Sunday, January 18, 2015

More and more economic war

President Maduro arrived in Caracas yesterday from his trip to China, Russia and several OPEC countries and declared that the opposition had attempted to sabotage his tour: “I knew that the right would go crazy once I had announced the tour. The first thing they tried to do was to sabotage the tour. [But] I had to do this tour, (…) the oligarchic right was not going to sabotage it.”

Maduro also assured that, in face of the economic war the government claims is being waged against Venezuela, the country needs to make “an economic transition to a productive socialism.” He therefore announced that he would be calling wholesale distributors to the presidential palace of Miraflores to make them sign an “ultimatum” to force them to stop hoarding basic products.

The web page Runrunes has published an interesting graphic showing the number of times the “economic war” has been mentioned.

According to Lisseth Boon from Runrunes the first time the term was mentioned was by Chávez in June 2, 2010. At that time the term referred to an economic war that would be waged against the bourgeoisie by the government. The term faded from use during 2011 and 2012 but resurged from January 2013 on. Since then the “economic war” has been mentioned 288.

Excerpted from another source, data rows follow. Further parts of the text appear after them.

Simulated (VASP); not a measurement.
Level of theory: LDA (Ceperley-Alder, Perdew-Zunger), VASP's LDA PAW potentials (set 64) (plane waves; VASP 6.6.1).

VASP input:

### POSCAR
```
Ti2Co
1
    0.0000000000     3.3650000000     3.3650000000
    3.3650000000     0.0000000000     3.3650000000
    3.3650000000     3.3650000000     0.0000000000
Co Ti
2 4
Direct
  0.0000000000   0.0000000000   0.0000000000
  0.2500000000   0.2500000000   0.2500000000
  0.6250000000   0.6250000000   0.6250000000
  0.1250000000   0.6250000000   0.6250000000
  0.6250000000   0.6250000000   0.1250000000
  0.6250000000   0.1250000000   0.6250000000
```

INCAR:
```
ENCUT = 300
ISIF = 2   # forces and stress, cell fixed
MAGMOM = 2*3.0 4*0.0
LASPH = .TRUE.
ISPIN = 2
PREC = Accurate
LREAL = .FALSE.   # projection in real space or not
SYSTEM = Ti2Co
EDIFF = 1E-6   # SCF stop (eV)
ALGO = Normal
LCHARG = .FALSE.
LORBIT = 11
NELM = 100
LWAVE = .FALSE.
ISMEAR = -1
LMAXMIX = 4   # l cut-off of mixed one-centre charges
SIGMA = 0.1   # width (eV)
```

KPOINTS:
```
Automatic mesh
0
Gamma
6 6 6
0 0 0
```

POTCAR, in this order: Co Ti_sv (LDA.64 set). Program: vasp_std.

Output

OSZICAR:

The Runrunes graphic is very good because it puts the times the “economic war” has been mentioned against a timetable with the main economic data for the different periods. However it’s very difficult to pinpoint what constitutes a “mention” of the term because, as can be seen in previous posts of this blog, many government officials of very diverse levels make declarations about different aspects of the “economic war”. Also, public media, such as AVN and the government funded Telesur, mention the term often.